I bought this book because the opening line hooked me:
“It was an airport gypsy who told me that I had to kill my husband. She may have been the first to say the words out loud, but she was only giving voice to a thing that I’d been trying not to know for a long, long time.”
The first paragraph displayed a fresh, direct, authentic voice combined with compelling story telling craft and a willingness to tackle the most difficult emotions – the ones that bring us shame but also show is that we are alive, the ones that make us most ourselves, even if it’s a self we don’t like so much.
The rest of the book didn’t disappoint, it exceeded my expectations.
This isn’t just a sassy firecracker of a woman dealing with her abusive husband with witty lines and a smile on her face. This book crawls inside an abusive relationship and makes you live there. It makes you understand why she lives there and how she fuels the flames that burn her. This is physical and real and refuses to bow its head to politically correct clichés.
This book deals with broken people who cannot be fixed but may, perhaps be saved, even if they cannot save themselves.
It is about love and how that can get twisted up with hate and betrayal and loss and guilt.
It is a thriller that will keep you turning the pages and needing to know what happens next.

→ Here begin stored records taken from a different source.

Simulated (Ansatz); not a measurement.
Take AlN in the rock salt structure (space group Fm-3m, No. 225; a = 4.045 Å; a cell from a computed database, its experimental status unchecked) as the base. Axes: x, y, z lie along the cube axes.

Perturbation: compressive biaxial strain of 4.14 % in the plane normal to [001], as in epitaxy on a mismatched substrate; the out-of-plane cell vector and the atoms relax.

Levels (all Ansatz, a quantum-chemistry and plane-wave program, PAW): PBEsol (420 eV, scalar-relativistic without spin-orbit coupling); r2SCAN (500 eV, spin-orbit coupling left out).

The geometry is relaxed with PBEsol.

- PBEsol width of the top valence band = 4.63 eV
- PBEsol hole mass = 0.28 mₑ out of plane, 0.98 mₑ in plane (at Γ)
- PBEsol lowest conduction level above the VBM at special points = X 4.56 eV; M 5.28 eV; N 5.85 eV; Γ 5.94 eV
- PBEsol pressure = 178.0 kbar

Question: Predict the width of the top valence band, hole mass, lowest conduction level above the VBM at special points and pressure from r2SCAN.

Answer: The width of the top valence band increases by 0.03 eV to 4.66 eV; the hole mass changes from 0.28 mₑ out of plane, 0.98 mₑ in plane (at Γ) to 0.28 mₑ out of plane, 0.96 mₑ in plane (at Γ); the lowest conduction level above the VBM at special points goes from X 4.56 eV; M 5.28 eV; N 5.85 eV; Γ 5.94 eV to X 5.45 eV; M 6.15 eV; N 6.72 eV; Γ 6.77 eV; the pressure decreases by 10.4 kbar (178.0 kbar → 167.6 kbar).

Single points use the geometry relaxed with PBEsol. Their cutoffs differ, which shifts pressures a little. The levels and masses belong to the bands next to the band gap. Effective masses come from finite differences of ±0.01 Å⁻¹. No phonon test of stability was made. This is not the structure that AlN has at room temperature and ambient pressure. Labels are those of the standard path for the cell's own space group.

In this book, nothing is what it first seems but this is not the sleight of hand of the locked-room-murder mystery, this is about a slowly deepening perception of who these people are, what they mean to each other and what that does to them.
The thing I enjoyed most about the book is the sheer skill of the writing. Joshilyn Jackson slips back and forth along time lines and changes of perspective and variations of mood effortlessly. Her dialogue is perfect, her language is precise and unaffected. She is, literally, a joy to read.
This was the first novel of hers that I’ve read, but I now have “The Gods of Alabama” on order.